But what made me do it? That inspired idiocy of our teenage years that makes our choices just a little more instinctual than is conventionally wise, I think.
I was not, to put it mildly, a good student in high school. I was largely distracted by the usual things, and maybe one or two more-unique ones. So my freshman and sophomore years were a relative wash, academically speaking. I played in band and did one play - Midsummer's - finally, in my sophomore year, and I loved it and was utterly terrified and pretty much spent the entire time I wasn't on stage reading gay-themed sword-and-sorcery novels crouched in a corner next to the door of the dressing room. And then I quit band, and then Kara Schiffner cast me in her play, and then I fell ridonkulously head-over-heels for her, and I suddenly lost 40 pounds, and . . . well, life moves pretty fast. You don't stop and look around once in a while, you might suddenly find yourself being asked to choose a college.
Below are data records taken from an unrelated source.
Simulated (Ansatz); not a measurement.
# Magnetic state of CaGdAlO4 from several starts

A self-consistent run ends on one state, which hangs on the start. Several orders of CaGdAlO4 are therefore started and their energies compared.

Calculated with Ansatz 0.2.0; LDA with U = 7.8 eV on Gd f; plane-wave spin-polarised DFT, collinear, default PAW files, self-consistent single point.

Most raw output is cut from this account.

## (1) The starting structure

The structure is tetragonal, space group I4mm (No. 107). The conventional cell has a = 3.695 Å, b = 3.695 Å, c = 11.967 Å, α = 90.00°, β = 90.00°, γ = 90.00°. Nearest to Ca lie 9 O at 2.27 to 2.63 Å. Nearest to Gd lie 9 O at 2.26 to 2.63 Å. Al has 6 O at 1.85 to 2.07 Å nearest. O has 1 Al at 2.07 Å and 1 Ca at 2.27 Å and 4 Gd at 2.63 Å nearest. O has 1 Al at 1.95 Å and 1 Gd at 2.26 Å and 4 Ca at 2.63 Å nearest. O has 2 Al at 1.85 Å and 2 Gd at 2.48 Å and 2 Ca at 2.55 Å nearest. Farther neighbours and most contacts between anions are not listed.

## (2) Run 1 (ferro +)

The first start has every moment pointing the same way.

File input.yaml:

At least my work went way up in quality for those last two years of high school, and I discovered for the first time just how much I enjoyed being hopelessly busy, so long as it was with projects to which I could make a unique contribution. When I started visiting schools, I figured the most memorable and significant aspects I could market (already I was concerned with advertising myself) were things I had done at the theatre conferences we attended. So I called myself an actor, and visited the theatre departments. At the same time, I was geeking out like nobody's business over writing of all sorts, and kept an eye on a double major. It is totally possible that I never gave a practical thought to my future. Money? Psh. Security? What is that, exactly?
My driving principle was that I didn't want to live with any major regrets. I didn't want to take the easy way, follow a set path. I had to at least try to make a life out of the things I loved to do. If I failed, I should at least be able to look back and say I failed honestly and had my answers.
So VCU it was for a BFA with nominal minor in creative writing (nominal because the theatre department at the time wouldn't recognize a minor in anything). It was urban, relatively speaking, which would prepare me for my culturally adventurous future. It had an English department (Shenandoah did not) and it didn't intimidate me the way Virginia Tech did with its vast Jeffersonian persona. (I didn't get into William & Mary, presumably because of my wastrel years.) And, yes, okay - there was a certain person I was seeing at the time on her way to the same school. Instinct over convention.
I was a person who needed that experience, so I'll always treasure it. Some actors can excel without technique or training, but I'm way too analytical for that and I quickly discovered in college that I had never known how to act, to be an actor. Personally, I don't think I would have figured that out if I had simply tried out for plays while pursuing a major in business, or skipped college altogether to live in Chicago. Maybe - who knows - but I doubt it. So it became a mission, to learn as much as I could about my "chosen" major, and my obsessiveness had a good excuse to flourish.
I've always been a little tunnel-visioned. It's interesting to realize that my dearest friends have all at one time or another had to decide to just trust and/or forgive me for that, and the way it makes me socially awkward or altogether absent. Even the woman who ended up marrying my silly ass was someone I knew in high school who was still interested in knowing me after I essentially vanished into my first professional theatre jobs for a year. The mixed emotions about my college education stem from looking back - free from tunnel-vision - and realizing I should have left after two years. I had learned everything I was going to by then. Maybe it was just an allegiance to the path I had set, but I stayed, and got a degree in the fine arts (as they say).
Going to school for those wacky liberal arts was the right choice for me; staying may not have been the best. But one more thing: There is value in committing oneself whole-heartedly to just about anything for a time. It can be a period of great discovery, as mine was, and we don't always have that luxury as we grow older and more encumbered with (in many cases welcome) duties. Does one have to pay tuition to do that? I think that all depends on one's personality in terms of a need for structure. I need structure, but in part as something to be a contrarian against. Let's not even try to analyze what freakin' Franko needs...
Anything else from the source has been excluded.